Alabama Proves Voter ID Laws Are Racist
Alabama Proves Voter ID Laws Are Racist – Political Moll
Before gutting the Voting Rights Act, Chief Justice John Roberts asked if “the citizens of the South are more racist than the citizens of the North?” It didn’t take that long for him to get his answer.
In 2013, the Supreme Court struck down key provisions of the 1965 Voting Rights Act which required certain states with a history of racial discrimination to obtain preclearance before implementing any changes that affected voting. The Roberts court claimed that “things have changed dramatically” since the law was written and that Congress could write new rules based on current conditions. The former slave states wasted no time in passing new voting restrictions which had been difficult for them to get approved in the last 50 years.
The next year, Alabama was finally able to implement a law requiring photo ID’s to vote.Then this week, Alabama announced it would stop issuing drivers licenses at 31 satellite DMV offices due to budget cuts. Aside from the burden of making people have to drive to another county to get a driver’s license, this presents a hardship for those wanting the most common form of identification used at the polls. Worst of all, this affects two-thirds of counties in the “black belt” region, including every county where 75% of the registered voters are nonwhite! The state tried to assure skeptics that voters could still obtain special Voter ID cards through the Board of Registrars offices or through a traveling mobile ID van. Regardless of whether a different office can handle the shift in volume being displaced, this seems like another unnecessary barrier which the state is presenting to people simply to meet the state’s own imposed requirements. Proponents of voter ID laws have always argued that these laws are not a burden because identity cards are easily obtainable and (aside from time off from work and transportation costs) theoretically free, but closing offices and relocating services seems to send the opposite message. If a state makes something a requirement to exercise a constitutional right, then that’s something the state should never be able to cut from its budget. After all, they had to have known that requiring more people to have ID cards would cost more.

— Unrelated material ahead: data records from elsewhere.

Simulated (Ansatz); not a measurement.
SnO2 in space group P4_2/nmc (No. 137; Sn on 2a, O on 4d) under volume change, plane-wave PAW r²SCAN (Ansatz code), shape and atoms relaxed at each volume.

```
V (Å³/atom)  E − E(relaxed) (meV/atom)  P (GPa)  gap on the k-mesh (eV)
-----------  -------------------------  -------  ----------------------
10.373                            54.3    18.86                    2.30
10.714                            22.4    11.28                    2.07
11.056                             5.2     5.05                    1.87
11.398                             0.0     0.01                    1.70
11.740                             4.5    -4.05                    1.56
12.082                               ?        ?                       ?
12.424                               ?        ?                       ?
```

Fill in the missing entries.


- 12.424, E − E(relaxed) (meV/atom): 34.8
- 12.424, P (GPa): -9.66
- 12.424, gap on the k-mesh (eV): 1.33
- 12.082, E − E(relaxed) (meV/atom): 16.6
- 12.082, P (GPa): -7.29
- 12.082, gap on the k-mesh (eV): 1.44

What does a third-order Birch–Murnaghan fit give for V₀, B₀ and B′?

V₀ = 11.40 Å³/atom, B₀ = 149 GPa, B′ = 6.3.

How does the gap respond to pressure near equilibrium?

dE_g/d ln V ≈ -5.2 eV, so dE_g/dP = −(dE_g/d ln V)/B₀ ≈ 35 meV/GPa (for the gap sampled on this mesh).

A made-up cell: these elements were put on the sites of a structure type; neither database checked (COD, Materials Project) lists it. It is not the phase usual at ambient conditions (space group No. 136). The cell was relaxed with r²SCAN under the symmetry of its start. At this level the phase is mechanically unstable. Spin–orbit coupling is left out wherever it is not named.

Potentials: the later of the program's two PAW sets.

Alabama was, until recently, under scrutiny for its known history of suppressing black votes. That this change has a disproportionate effect on the black community seems to be more than mere coincidence. After all, if Alabama were genuinely concerned about its shameful reputation, one would think they would want to avoid even the appearance of racial disparity. Again, even assuming the voter ID issue can be resolved elsewhere, the difficulties in just obtaining a driver’s license may be insurmountable. You not only have to know somebody who has a car and a license, but who is also able to drive you to another county, to DMV offices absorbing traffic from other counties. People who don’t have cars are less likely to know people who do, that’s not likely to improve under these conditions. And the state has decided that this is acceptable in predominately African American counties, but not in predominately white counties. Out of touch white conservatives often cannot seem to believe that there are millions of citizens in the U.S. without driver’s licenses or other ID’s that meet tough voter identity requirements, but it’s now evident they’re just privileged to live in areas where that’s not a concern. They’re certainly never the ones offering to drive any of the affected people to the DMV.
Giving the benefit of the doubt if this is just coincidental, can it be judged the same as a deliberate policy? As I’ve written before, conservatives are constantly struggling to revise their arguments to sound less bigoted once those reasons become unpopular. For instance, segregation was invented specifically to disadvantage people of color. But Jim Crow’s injustices were too obvious for decent people to overlook, so segregationists invented “separate but equal” to make it more palatable to those who weren’t overtly racist but might still support such a system if it had the illusion of fairness. Practically any racially disparate systems in America today can be traced back to the nation’s original sin of racism, from poverty and unemployment to criminal justice and prison populations. The next generation of conservatives may not be as prejudiced, but perpetuating a system of racial inequality is still racist. If conservatives want to stop being seen as racists, then they need to stop promoting policies that yield the exact same result. Especially when there’s really no good reason.
Proponents of voter ID laws want people to think that their motives are to reduce voter fraud, not to suppress votes. This is questionable because voter fraud is statistically an imaginary problem. Tea Party extremists divorced from facts and reality go so far as to allege that President Obama was only elected because of widespread fraud, when in reality cases of actual voter fraud are rare and have no effect on election results. Impersonation is simply an ineffective way to try to change the outcome of an election, the tried and true method is voter suppression. America already has low voter turnout, so it’s hard to argue that making it harder to vote is making the process any better.
A reasonable person, evaluating non-existent voter fraud with the knowledge that millions of eligible voters lack the identification demanded by these laws, would not put the burden on the voters to have to obtain a new form of ID just to exercise their constitutional right in the first place. Even a less rational person still obsessing over the minuscule fraud could concede it would be necessary to bring society up to compliance before implementing a law that could disenfranchise far more legitimate votes than it would prevent fraudulent ones. That is, if voter suppression wasn’t the real intention all along.